Saturday, January 24, 2009

To Lock or Not to Lock?

Over the weekend, I was at CUSEC 2009 and an interesting computer science problem occured to me. Let me know what you think.

Consider a multi-threaded application with (at least) two threads: the main thread and a message-based worker thread.

Consider also an indexed ADT and consider a synchronized iteration through the elements of this enumeration (shown for clarity in Java without loss of generalization), running in the main thread:

List list = getList();
synchronized (list) {
    for (int i = 0; i < list.size(); i++) {
        T element = list.get(i);
        process(element);
    }
}

And consider a process(T element) method that sends a message to the worker thread to process this element. This worker thread, in turn, processes the element by accessing the original enumeration in a synchronized fashion. For example:

private void processInWorkerThread(T element) {
    List list = getList();
    sychronize (list) {
        // For example, get the index
        // within the list:
        // int index = list.indexOf(element);
        // setResult(index);
        respondToMainThread();
    }
}

When the enumeration is run, this algorithm will cause a deadlock. The main thread is waiting for the background thread to unblock, which will only happen when the main thread releases its lock on the list, which will never happen. This is deadlock.

Spotting a deadlock is one thing. Fixing a deadlock is another. And fixing a deadlock in a clean, future-proof, backwards-compatible way is practically an extinct species.

Clearly there is something wrong with the above design. Point out the flaws, what the options are, how you would fix them, and why you chose the solution that you chose. I welcome clarifying questions regarding the context or scope of the application.

Let the commenting begin!

3 comments:

Anonymous said...

Hey man, I dig your blog. Chantale sent me the link.

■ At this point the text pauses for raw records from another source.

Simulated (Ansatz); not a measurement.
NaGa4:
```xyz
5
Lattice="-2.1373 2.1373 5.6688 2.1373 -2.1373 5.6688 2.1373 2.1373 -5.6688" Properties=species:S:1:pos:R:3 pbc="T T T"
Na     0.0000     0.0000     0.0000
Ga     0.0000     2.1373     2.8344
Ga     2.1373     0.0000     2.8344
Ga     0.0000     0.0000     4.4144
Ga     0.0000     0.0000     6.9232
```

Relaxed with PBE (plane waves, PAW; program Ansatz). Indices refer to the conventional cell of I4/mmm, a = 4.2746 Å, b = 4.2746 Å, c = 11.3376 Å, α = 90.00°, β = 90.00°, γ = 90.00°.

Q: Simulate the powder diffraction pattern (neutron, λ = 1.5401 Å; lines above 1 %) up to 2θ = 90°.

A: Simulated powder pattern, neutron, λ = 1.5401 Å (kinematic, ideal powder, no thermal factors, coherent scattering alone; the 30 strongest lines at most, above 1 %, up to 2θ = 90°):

Anyway, in this specific example, the "list" referred to by your main method is different than the "list" in processInWorkerThread() is declared locally and allocated separately. So, they don't refer to the same thing and should not deadlock.

I actually don't know much about Java, but have had to deal with my share of syncronization problems with the Linux kernel. In TLK, they are *very* conscious of which functions are allowed to take which locks, and if a function must take multiple locks, they are done in a very specific order (for example, process A will not try to take locks x and y, while process B tries to take locks y and x). This all seems a bit clunky. I'm sure there's a nicer way to do it. I wonder what others have to say about it.

-dsc
david.scott.clawson AT gmail

Eric Savoie said...

I'm not sure I understand the problem...

What is the point of having a worker thread when it is never allowed to run concurrently with the main thread anyway?

I would just put all that work in a single thread thus avoiding any possibilities of deadlock.

Catalin Patulea said...

@dsc:
Thanks for the compliment -- hopefully what this blog lacks in quantity I make up in quality ;-)

In fact, "list" by definition refers to the same object -- otherwise the code wouldn't semantically make sense.

Experiment with this Eclipse project: http://vv.carleton.ca/~cat/code/locker.zip

@Eric:
I like your thinking. In any real situation the first thing I ask myself is: is there a simpler way to do X? Keep it simple, stupid!

However, let's assume for the sake of discussion that collapsing the algorithm into the main thread is not an option. For example, we may want to be able to take advantage of multicore processors by launching multiple worker threads. Perhaps, even, this application is distributed on a cluster and the "lock" is actually a distributed lock.

In retrospect, I think I forgot to ask myself one question when I wrote this code: what is the purpose of synchronization in this case? I didn't give it much thought past "when in doubt, use a lock!"

It's helpful to think of this problem as a readers-writers problem. It becomes clear then, that the lock being acquired by the main thread as well as the worker threads is a read lock. Since the main thread has already acquired a read lock on the list, there is no reason the worker thread (a reader as well) should have to wait to, well, read the list.

I won't go into details on the actual implementation of the fix, because so many have done so before me. I think what's important is to recognize well-known problems in our own work and not reinvent the wheel (often incorrectly).